"7. I am sending you under separate cover a copy of the International Convention for the Safety of Life at Sea, also copies of Revenue-Cutter Service Bulletins Nos. 1, 3, and 5, covering reports of ice patrol for the years 1913, 1914, and 1915, respectively. The report of the ice patrol for 1916 has not yet been published.
"Respectfully,
"(Signed) E.P. Bertholf,
"Commodore Commandant."
LOST LINERS.
About forty years ago the fine British barque David G. Worth, commanded by Capt. Thomas Williams, and owned by the writer, James Sprunt, sailed from Wilmington, N.C., with a full cargo of naval stores bound for the United Kingdom. The owner had spent $10,000 for extensive repairs in London on the previous voyage, and the ship was in every respect staunch and strong and classed A1 Lloyd's and 3/3 II French Veritas. The captain's wife accompanied him, and the crew numbered sixteen.

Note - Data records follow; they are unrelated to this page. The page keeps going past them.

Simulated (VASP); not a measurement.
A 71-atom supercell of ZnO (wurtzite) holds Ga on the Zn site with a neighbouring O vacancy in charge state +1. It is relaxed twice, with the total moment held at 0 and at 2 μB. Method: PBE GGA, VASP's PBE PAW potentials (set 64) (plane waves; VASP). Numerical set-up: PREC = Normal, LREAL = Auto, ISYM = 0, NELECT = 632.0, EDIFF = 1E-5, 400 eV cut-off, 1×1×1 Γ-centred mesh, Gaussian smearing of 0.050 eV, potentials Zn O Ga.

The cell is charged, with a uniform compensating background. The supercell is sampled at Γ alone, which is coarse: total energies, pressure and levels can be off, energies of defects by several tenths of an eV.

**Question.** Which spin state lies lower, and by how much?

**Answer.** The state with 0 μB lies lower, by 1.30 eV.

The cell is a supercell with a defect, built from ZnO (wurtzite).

From the day of her departure from Wilmington bound to Bristol up to the present time, not a word, not a sign of her, has ever come to light. As Mr. Joseph Horner said in Lost Liners:
"We only know she sailed away
"And ne'er was seen or heard of more."
"Lost absolutely, in the fullest and most awful sense of the term! Swallowed up wholly, mysteriously, by the devouring sea! Such has been the fate of many gallant ships; no single survivor to tell the story; no boat or piece of wreckage, no bottle, not a sign or syllable from the vasty deep to reveal the nature of the awful catastrophe by which vessel, cargo, crew, and passengers were blotted out of existence! There is a weirdness, an awful terror, in such mysterious disappearances. They fill the imagination with horror, and cause mental tension in the minds of relatives of the lost far harder to bear than when the fate of a wrecked vessel is told by survivors. The sinking of the Royal Charter, or of the London, or of the Northfleet, though gruesome and harrowing, does not produce in the mind that sense of pain which comes with the recollection of the fate of the President, or of the Pacific, or of the City of Boston."
Continuing, Mr. Horner in Chambers's Journal says: "The number of vessels which have so mysteriously disappeared at sea that not a trace of them or of their crew or passengers has ever been found is larger than most people imagine. In the North Atlantic service alone, from the year 1841, when the President disappeared with 136 souls, to 1890, when the Thanemore of the Johnston Line, with 43 lives, never came to port, there have been, inclusive of these, no fewer than 24 big steamers absolutely and completely blotted out of human knowledge, together with their crews and passengers, numbering in all 1,453. At a very moderate estimate, the value of these vessels with their cargoes could not have been less than £5,000,000. The sum of human agony involved is terrible to contemplate. And every year vessels are posted up as missing.